Productizing Storage Services the IBM Way
How do you help businesses better manage information and increase the performance of their database and storage-related infrastructures?
It seems that just about every Big-Iron storage vendor is trying to get into the services business. There are several reasons for this move, of course. For one, a publicly traded services company can sell stock at 30 times earnings without Wall Street analysts batting an eyelid, while a storage hardware company is likely to get flamed for floating paper amounting to more than twice earnings.

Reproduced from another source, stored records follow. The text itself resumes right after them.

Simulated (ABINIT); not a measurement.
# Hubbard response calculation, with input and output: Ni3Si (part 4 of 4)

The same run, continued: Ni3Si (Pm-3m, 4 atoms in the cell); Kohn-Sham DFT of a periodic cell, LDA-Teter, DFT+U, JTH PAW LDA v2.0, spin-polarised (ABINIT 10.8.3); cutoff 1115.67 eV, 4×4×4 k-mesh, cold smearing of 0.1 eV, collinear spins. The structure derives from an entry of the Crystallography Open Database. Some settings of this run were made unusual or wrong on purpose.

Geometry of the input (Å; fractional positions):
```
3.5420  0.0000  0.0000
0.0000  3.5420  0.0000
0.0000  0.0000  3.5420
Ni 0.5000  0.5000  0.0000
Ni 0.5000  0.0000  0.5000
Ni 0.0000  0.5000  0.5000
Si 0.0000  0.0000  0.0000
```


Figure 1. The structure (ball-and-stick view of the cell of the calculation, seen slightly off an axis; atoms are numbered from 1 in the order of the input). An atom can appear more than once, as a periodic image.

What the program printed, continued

In addition, with less than 5 percent annual growth in IT spending among traditional customers of Big Iron, hardware sales have been relatively flat in recent years. Services are where money is being spent by companies seeking to get the most bang from the bucks already spent on hardware or by those trying to forestall hiring more permanent staff for pressing IT projects.
For these reasons, and many others, services are a big deal. When EMC announced earnings shortfalls of 33 percent and layoffs of 4 percent of their staff last week, they sweetened the news by reasserting their goal to increase earnings from software and services. At Sun Forum last week in Las Vegas, services got the spotlight both on stage and off.
It is IBM, however, that currently leads the mass of hardware vendors heading down the services path. IBM has divested some of its hardware assets in recent years and secured through partnerships the equipment offerings it preferred not to build itself. Last year, Big Blue joined with Network Appliance Filers instead of building its own NAS boxes for enterprises. Instead of diversifying its hardware product lines, IBM has been laser focused on building its services business, going so far as to change its 100+ year self description with Dunn & Bradstreet from hardware manufacturer to software and services company.
Service is a challenging business, of course, especially when the size and complexity of an organization grows. This, according to Paul Fried, vice president of Storage and Data Services at IBM, explains the announcement the company is making today.
On its face, the announcement comes as no surprise. Quoting from the release, IBM is initiating a set of services and software “to help businesses better manage information and increase the performance of their database and storage-related infrastructures. Designed by information management and storage infrastructure experts, the new service products enable businesses to tackle information overload and surging data growth by smartly mining existing data, reducing data management complexity and better aligning storage infrastructures with the value of business information. The service products will be available from IBM Global Technology Services and represent the latest step in IBM's strategy to deliver traditional labor-based technology services in a manner similar to the delivery of technology products.”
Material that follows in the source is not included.